May The Road Rise
Namaste
Eighteen years ago I didn’t know most of you. Some of you I’ve known for a few months or years, some ten or even 15 years, some longer — long enough to have watched your bodies change, your lives change, long enough that this practice has outlasted jobs, moves, losses, and the ordinary churn of being alive. We built something here that doesn’t have an easy name. Not friendship exactly, though it’s that too. Something closer to witness. You let me watch you breathe through hard poses and hard times, and I got to be the one steady thing in the room while everything else kept moving.
That steadiness was never the point, though. The point was always the breath itself — in, and then out. Every inhale we’ve shared in this room has ended. Every one. And that’s not a small thing to practice ten thousand times over a decade or two: the willingness to let a full breath go so the next one has room to arrive. We’ve been rehearsing this all along, without even realizing it.
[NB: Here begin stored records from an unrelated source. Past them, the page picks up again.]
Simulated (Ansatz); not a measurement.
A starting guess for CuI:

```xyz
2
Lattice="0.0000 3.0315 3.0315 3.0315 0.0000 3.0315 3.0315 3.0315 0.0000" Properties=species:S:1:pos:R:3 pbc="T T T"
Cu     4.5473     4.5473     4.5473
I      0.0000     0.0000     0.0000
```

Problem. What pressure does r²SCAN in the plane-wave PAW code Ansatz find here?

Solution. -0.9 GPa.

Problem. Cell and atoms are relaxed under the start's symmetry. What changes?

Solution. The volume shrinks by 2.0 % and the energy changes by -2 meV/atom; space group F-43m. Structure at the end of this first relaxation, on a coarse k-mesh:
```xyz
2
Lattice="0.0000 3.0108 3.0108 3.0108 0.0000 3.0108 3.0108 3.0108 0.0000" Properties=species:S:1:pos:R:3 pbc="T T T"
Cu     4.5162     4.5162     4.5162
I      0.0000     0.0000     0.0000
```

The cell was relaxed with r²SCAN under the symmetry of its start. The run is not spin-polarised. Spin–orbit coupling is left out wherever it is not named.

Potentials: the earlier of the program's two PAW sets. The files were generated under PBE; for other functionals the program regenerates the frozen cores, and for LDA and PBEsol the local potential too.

So today isn’t really an ending, even though it feels like one. It’s the exhale at the end of a long, good inhale. What we built here — the trust, the steadiness, the years of showing up for each other on the mat — doesn’t disappear because the room changes. It moves into whatever comes next, the way one breath moves into the next, the way a held pose moves into whatever follows it.
Thank you for whatever time you and I have spent together. Thank you for trusting me with your bodies and, somewhere along the way, with more than that. Thank you for showing up here FOR ME. You’ve all propped me up and kept me going through my ups and downs, whether you realized it or not. Whatever is next for each of us — let’s meet it the way we’ve met everything else in this room: together, breathing, and unafraid to let go of what was so we can be fully awake for what’s next.
May the road rise to meet you,
May the wind be always at your back.
May the sun shine warm upon your face,
The rains fall soft upon your fields.
And until we meet again,
May God hold you in the palm of His hands.